Time for Domestic Cruising
Since the cruise segment in India is still at a
very nascent stage, the opportunity lies in
developing the domestic ocean cruising market. A significant number of travellers in India are still unaware of how a cruise holiday can be a great option of exploring new destinations as well as indulging in onboard facilities on a single trip. It is advisable to launch a contemporary ship sailing in the domestic waters. This would allow passengers from India get a first-hand experience on
their home turf since the product would be effectively cheaper than its international counterparts. As a majority of the population in India is still not familiar about cruising, it is difficult to develop and sustain a product that is targeted at only a niche premium segment. At this juncture, it is imperative that a ship sailing in Indian waters is launched, which would be a novelty. It should be targeted at
a larger audience to not only popularise the segment and product at large, but also elevate India’s tourism offering.

Moreover, a domestic cruise ship docking and making ports of call in the country would also draw the interest of and promotional investment from the state tourism boards in showcasing the best of what their coast can offer in terms of sightseeing and accommodations, besides local culture and cuisine. Hence, a mass product is preferable at this stage.

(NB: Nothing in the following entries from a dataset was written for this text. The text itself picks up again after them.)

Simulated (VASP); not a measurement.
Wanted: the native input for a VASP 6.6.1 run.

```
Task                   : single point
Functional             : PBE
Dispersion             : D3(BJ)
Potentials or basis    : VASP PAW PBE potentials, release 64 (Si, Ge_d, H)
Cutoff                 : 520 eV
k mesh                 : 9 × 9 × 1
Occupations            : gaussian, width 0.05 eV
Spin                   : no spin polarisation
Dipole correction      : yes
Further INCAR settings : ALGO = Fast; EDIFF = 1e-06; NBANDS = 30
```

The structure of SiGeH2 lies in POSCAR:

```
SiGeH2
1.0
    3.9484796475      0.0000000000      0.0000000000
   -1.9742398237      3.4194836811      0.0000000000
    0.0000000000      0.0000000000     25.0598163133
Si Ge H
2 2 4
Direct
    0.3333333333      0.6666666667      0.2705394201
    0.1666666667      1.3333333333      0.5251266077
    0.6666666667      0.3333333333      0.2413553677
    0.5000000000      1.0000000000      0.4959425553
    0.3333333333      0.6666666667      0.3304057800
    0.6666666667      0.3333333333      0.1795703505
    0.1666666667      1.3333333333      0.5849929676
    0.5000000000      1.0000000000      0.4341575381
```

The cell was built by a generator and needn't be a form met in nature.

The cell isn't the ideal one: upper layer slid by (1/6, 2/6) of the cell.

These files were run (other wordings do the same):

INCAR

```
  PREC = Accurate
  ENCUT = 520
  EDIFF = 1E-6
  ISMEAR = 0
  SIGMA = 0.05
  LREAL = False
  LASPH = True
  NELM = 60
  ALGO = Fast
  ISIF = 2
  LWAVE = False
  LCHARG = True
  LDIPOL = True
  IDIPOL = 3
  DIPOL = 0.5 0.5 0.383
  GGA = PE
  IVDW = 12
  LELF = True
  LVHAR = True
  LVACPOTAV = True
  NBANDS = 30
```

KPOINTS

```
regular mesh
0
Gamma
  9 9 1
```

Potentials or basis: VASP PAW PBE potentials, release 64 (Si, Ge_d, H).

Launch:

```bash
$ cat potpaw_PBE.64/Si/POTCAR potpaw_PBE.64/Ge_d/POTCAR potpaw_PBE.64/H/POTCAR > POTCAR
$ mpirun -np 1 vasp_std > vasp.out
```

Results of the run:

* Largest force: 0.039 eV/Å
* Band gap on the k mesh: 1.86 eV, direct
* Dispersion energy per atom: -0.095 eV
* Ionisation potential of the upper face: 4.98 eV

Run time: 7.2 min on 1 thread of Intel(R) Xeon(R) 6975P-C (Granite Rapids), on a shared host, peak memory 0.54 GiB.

However, there also exists a case for the launch of two distinct products for the Indian market, which may be distinguished as a mass product and a class product. Additionally, to make cruise tourism a vibrant segment, the foremost step is education of the travel agents and tour operators, since bookings in India are largely driven through them. Another crucial area that ne to be accorded adequate focus is the emerging Tier-II and III cities, which are the hidden gems because those are the markets where the majority of bookings will be generated from in the future. Since Indians are price conscious, while devising a cruise package, the cost-aspect should be given a detailed consideration.